Monday, July 28, 2008

Jazz is not dead

We just went to the student performances for the Stanford Jazz Workshop and it was exciting. They had three different stages with various combos playing at different times. Ages varied from middle school to high school; skill levels varied too. Some kids were good for their age; many were just plain good.

Performances ranged from young'uns getting started playing basic riffs on a blues progression, to older ones delving into tunes with a high level of harmonic and melodic complexity. It's exciting to see the advanced students trying out a broader palette of tone colors, dynamics, phrasing, interaction with their fellow ensemble members, etc.
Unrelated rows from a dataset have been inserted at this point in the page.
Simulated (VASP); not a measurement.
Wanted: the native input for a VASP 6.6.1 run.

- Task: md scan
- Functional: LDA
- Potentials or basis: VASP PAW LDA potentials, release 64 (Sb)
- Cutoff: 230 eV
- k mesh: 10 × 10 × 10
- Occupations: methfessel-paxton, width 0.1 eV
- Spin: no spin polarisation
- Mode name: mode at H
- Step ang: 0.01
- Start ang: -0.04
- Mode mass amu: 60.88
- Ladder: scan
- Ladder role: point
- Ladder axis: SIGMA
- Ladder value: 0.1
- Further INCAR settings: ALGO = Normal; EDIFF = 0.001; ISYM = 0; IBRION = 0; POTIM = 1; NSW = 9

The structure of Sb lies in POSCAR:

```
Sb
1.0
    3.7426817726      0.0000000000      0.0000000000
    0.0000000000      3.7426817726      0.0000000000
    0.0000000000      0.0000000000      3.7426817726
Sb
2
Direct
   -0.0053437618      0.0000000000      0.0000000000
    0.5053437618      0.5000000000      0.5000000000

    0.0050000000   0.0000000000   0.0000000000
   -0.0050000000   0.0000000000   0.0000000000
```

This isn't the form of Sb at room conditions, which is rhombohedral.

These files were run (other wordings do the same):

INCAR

The rhythm sections were surprisingly strong across the board. I don't know if that was by design or because the slots for those instruments were especially competitive. But it worked out really well, because the rhythm sections served an important function in keeping everything together during those times when individual student soloists weren't totally secure. I saw teen and pre-teen bassists and drummers who were pretty damn solid, and I'd be glad to have them back me up. And some of the

Some of the workshop faculty are quite inspired and inventive. One of them brought a troop of 15 violinists and a cello onto the stage. I half-expected a group "Twinkle Twinkle" a la Suzuki, but instead, he led them in this jam in which all of the players simultaneously improvised at a level at which they were comfortable, yet the end result sounded fascinating.

The whole event reminded me that I've been doing too much left-brained stuff lately and need to do some more right-brained activities. Perhaps more music listening, exposing myself to genres I don't listen to often, more music playing.